Here’s how to make President Biden’s housing initiative work
Centrists in the Senate remain in talks with the Biden administration in an effort to reach a bipartisan compromise on an infrastructure bill. Meanwhile, some House Democrats are preparing to move forward with no Republican support. One point of bipartisan agreement could be the White House’s call for a federal grant program encouraging localities to allow more housing construction at lower costs.
In the past, legislators from both parties have introduced bills to encourage localities to reduce barriers to housing construction. Something needs to change: Since the 1960s, the median renter has spent an increasing portion of income on rent, in large part due to increasingly rigid zoning, which stands in the way of housing construction that working people can afford. Getting the details right will determine whether any new grant program succeeds.
First, a federal program must be carefully targeted to all – and not just some – of the local policymakers with direct authority to reform zoning restrictions and permit-approval processes. Second, it must accurately measure which localities are truly making low-cost housing available, and which ones only appear to be doing so.
At the local level, the policymakers who enforce rules limiting housing construction and affordability don’t always have the political motivation for reform. Bipartisan support for the status quo, often in the form of “NIMBYism”, is simply too strong.
The costs of construction (noise, new traffic, more people using local services) are highly localized and frequently unpopular. The benefits, in contrast, are spread out. The identities of the people who will live in a new development generally aren’t known.
Fortunately, at the federal level, a bipartisan recognition of the problems that restrictive zoning causes exists. When locality after locality throws up obstacles to housing construction, entire regions become unaffordable. This burdens new and longtime residents alike and makes it difficult for many people to live where the best opportunities exist.
Democrats and Republicans have introduced bills that would encourage reform by tying existing grants to zoning reform efforts. But the potential upside of these bills is limited, because some jurisdictions, including some of the most exclusionary suburbs, don’t receive these federal grants to begin with.
The White House plan wisely suggests a “new competitive grant program that awards flexible and attractive funding to jurisdictions that take concrete steps.” A race-to-the-top style program is the best way to encourage more localities to continually improve the conditions for lower-cost housing construction over time.

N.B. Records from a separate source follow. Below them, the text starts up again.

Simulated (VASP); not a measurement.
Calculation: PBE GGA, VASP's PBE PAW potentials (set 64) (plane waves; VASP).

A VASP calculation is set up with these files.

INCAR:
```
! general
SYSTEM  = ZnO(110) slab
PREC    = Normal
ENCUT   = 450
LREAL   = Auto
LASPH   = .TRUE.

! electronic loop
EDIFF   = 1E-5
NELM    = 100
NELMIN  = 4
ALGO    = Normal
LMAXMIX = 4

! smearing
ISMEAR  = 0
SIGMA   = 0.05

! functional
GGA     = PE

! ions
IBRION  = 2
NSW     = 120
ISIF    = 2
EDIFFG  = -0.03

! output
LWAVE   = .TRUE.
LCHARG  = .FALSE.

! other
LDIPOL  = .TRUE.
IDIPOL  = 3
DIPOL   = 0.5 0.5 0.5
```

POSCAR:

Targeting the right jurisdictions isn’t enough, though. A successful federal program to encourage local zoning reform must also be based on the right metrics of success. Prior proposals have relied on measuring tweaks to zoning rules that look good on paper, but don’t necessarily improve real-world outcomes like affordability and the number of homes built. A line in a zoning ordinance that sounds like it permits lower-cost housing doesn’t always indicate construction feasibility.
For example, many localities permit single-family homeowners to build “accessory dwelling units” such as backyard cottages, English basements or garage apartments on their properties. This, in theory, should lead to more housing being available to those of modest means. But few localities have bothered to make the rules simple and realistic enough for homeowners to build these units.
In 2016, local officials in Washington, D.C., passed an accessory dwelling unit ordinance with lots of fanfare about improved opportunities for lower-cost housing construction. But through 2019, the city (with nearly 700,000 residents) permitted fewer than 100 such units. Rules on ceiling heights for basement apartments, distances of detached units from property lines and other barriers continue to stand in homeowners’ way.
Rather than rewarding changes on paper, federal policymakers should use a formula to rank localities based on their housing affordability and the number of new homes they permit. The key is to offer the largest grants to the highest-performing localities, and none to those that obstruct low-cost housing construction the most.
Beyond rewarding communities that create genuine housing opportunities with federal dollars, ranking localities creates transparency by showing which jurisdictions are using zoning to exclude new residents. It creates a tool to “name and shame” the worst offenders where zoning rules are the greatest burden for low-income residents. This may be one of the best tools available. Pointing out some of the most-restrictive localities (from Palo Alto, Calif. to Greenwich, Conn.) could draw attention to the harms that land use regulations cause in places where policymakers and voters consider themselves to be progressive.
The White House proposal is a welcome opportunity to enable more people to live in the regions of their choice at prices they can afford. But effective federal grants must be based on metrics that reflect localities’ actual openness to lower-cost housing construction, rather than superficial reforms that may not lead to real-world results.
Emily Hamilton is a senior research fellow with the Mercatus Center at George Mason University, director of its Urbanity Project.